Two conductors have the same resistances at $$0°C$$ but their temperature coefficients of resistance are $$\alpha_1$$ and $$\alpha_2$$. The respective temperature coefficients for their series and parallel combinations are :

Two conductors have the same resistance $$R_0$$ at $$0°C$$ but different temperature coefficients $$\alpha_1$$ and $$\alpha_2$$. The resistance at temperature $$T$$ can be written as $$R = R_0(1 + \alpha T)$$, so for these conductors: $$R_1 = R_0(1 + \alpha_1 T), \quad R_2 = R_0(1 + \alpha_2 T)$$.

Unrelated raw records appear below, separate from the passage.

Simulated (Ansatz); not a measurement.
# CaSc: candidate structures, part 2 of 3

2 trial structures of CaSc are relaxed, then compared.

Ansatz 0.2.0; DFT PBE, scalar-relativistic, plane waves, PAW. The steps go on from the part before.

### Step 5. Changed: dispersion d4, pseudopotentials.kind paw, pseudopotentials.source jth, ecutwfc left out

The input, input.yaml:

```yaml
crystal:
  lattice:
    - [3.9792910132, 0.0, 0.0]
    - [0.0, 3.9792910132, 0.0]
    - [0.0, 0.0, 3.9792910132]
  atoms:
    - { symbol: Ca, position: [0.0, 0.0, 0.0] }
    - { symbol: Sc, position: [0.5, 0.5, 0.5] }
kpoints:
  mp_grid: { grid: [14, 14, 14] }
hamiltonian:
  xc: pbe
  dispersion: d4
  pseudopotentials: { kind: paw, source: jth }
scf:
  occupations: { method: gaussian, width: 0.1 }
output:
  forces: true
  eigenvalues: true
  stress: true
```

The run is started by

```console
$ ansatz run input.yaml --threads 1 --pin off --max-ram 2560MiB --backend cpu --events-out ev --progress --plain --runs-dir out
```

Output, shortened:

For the series combination the total resistance is $$R_s = R_1 + R_2 = R_0(1 + \alpha_1 T) + R_0(1 + \alpha_2 T) = 2R_0\left(1 + \frac{\alpha_1 + \alpha_2}{2}T\right)$$, so the equivalent resistance at $$0°C$$ is $$R_{s,0} = 2R_0$$ and the effective temperature coefficient becomes $$\alpha_s = \frac{\alpha_1 + \alpha_2}{2}$$.

In the parallel combination one has $$\frac{1}{R_p} = \frac{1}{R_1} + \frac{1}{R_2} = \frac{1}{R_0(1+\alpha_1 T)} + \frac{1}{R_0(1+\alpha_2 T)}$$. Using the linear approximation $$(1 + \alpha T)^{-1} \approx (1 - \alpha T)$$ for small $$\alpha T$$ gives $$\frac{1}{R_p} \approx \frac{1}{R_0}(1 - \alpha_1 T) + \frac{1}{R_0}(1 - \alpha_2 T) = \frac{2}{R_0}\left(1 - \frac{\alpha_1 + \alpha_2}{2}T\right)$$ and hence $$R_p \approx \frac{R_0}{2} \cdot \frac{1}{1 - \frac{\alpha_1+\alpha_2}{2}T} \approx \frac{R_0}{2}\left(1 + \frac{\alpha_1 + \alpha_2}{2}T\right)$$, so the equivalent resistance at $$0°C$$ is $$R_{p,0} = \frac{R_0}{2}$$ and the effective temperature coefficient is $$\alpha_p = \frac{\alpha_1 + \alpha_2}{2}$$.

Key insight: When both conductors have the same initial resistance $$R_0$$, the effective temperature coefficient is $$\frac{\alpha_1 + \alpha_2}{2}$$ for both series and parallel combinations.

The correct answer is Option (2): $$\frac{\alpha_1+\alpha_2}{2}, \frac{\alpha_1+\alpha_2}{2}$$.